Operator: Our next question comes from the line of Peter Arment with Baird.

Peter Arment: Chris, I don’t think anyone would question the demand signals on supporting these multiyear agreements. But maybe you could just give us a little color on like how L3 is protected on the downside if there are changes thinking out. I know you probably thought a lot about that, but just curious to your thoughts.

Christopher Kubasik: Yes. Thanks, Peter. No, I mean, that’s absolutely a key focus of these negotiations. And the DoW understands we’re leaning forward as is the entire defense industrial base. We may have started sooner than the rest, but everybody understands that it’s more like a commercial world, right? You make the investments to get the long-term returns. And these 5 and 7-year deals, I think, are a big deal. I mean there’s bipartisan support for this, especially on missiles and munitions. And then it’s hard to predict the future. Hopefully, a lot of this will be funded through the reconciliation. That is 10-year money. So you could argue that, that could be covered in that. But yes, there will be protections for changes in quantities.

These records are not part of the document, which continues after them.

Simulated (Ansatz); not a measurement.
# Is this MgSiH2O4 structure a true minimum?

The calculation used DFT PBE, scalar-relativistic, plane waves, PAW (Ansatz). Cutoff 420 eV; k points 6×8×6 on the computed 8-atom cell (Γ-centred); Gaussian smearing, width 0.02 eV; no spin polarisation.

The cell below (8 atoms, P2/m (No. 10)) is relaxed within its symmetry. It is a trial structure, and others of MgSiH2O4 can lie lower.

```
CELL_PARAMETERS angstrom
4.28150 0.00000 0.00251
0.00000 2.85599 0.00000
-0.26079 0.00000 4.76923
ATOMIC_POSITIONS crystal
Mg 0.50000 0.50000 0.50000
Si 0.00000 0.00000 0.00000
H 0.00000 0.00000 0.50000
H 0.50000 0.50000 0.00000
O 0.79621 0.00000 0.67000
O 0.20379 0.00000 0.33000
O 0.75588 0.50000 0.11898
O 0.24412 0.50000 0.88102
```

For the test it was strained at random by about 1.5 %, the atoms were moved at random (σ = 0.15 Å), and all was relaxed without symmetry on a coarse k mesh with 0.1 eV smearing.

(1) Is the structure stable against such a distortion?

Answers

And I guess, in the unlikely event that a program is no longer funded or needed. But given the demand signal, it’s hard to imagine that, that would occur at least in where we’re focused, which, of course, is missiles and munitions. So that will be the next step. The framework agreement, obviously, at a high level, there’s an agreement relative to that. Now we just need to reduce it to writing. So great question, but clearly, that’s on the top of everybody’s list for the entire industry. And I think we’re all going to be aligned and get the protections we need.

Operator: Our next question comes from the line of Scott Mikus with Melius Research.

Scott Mikus: Going back to Peter’s question, I’m just curious at Missile Solutions, you have an aggressive volume ramp over the next decade. Just curious, how much of your material spend at Missile Solutions is with sole-source suppliers? And when you firm up your multiyear agreements with the Department of War, are you also going to lock in those key suppliers so you’re protected on inflationary pressures?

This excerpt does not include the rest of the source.